This is pretty much a gluten/wheat free version of my Green Chile Spinach Quiche which I absolutely love! I wasn't sure how this would turn out since I love the crust so much in quiche, but this turned out really delicious! This is also a great low carb option. This makes 2 pies, but I couldn't find one of my pie plates, so I used 2 2-quart glass bowls. I also only used 1 Tbsp of butter and I didn't miss the extra butter at all.
Ingredients
1 tsp baking powder
1 tsp salt
12 eggs
8oz Colby-Monterey Jack cheese, shredded (I like to use reduced fat if I can)
2 cups 2% low fat cottage cheese
10oz fresh or frozen spinach (if frozen, thaw and drain)

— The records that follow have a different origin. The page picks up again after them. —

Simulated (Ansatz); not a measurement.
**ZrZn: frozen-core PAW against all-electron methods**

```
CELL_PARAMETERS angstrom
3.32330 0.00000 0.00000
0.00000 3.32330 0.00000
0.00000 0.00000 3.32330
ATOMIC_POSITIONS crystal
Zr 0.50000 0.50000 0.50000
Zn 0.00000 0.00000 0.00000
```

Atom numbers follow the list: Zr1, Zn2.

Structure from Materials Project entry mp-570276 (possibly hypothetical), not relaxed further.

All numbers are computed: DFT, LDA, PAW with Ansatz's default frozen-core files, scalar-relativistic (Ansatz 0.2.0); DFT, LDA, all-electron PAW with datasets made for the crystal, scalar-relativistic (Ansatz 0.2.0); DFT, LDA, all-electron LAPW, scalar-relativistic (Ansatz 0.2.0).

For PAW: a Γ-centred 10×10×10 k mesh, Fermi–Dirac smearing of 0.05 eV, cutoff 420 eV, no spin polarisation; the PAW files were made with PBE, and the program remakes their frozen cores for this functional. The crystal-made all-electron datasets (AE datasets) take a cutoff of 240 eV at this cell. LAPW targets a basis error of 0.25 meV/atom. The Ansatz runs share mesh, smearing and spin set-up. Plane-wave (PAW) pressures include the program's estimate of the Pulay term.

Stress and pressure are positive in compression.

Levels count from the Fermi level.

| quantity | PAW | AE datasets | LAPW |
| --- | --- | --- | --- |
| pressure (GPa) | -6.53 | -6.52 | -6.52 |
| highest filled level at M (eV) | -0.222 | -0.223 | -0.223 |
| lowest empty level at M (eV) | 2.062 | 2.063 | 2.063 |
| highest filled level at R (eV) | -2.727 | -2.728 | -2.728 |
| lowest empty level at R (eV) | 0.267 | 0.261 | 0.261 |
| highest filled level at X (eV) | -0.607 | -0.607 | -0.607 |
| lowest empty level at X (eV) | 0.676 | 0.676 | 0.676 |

7oz can chopped green chilies
1 Tbsp butter
Directions
Preheat oven to 350 degrees. Melt butter in a large skillet and sautee spinach until wilted. Set aside. Beat eggs in a large bowl until smooth. Slowly add salt and baking powder and mix until no lumps remain. Stir in shredded cheese, cottage cheese, spinach, and green chilies until blended. Divide between 2 sprayed pie plates or 2-quart dishes. Bake 35-40 minutes until the quiches are lightly browned and the center comes out clean when you insert a knife.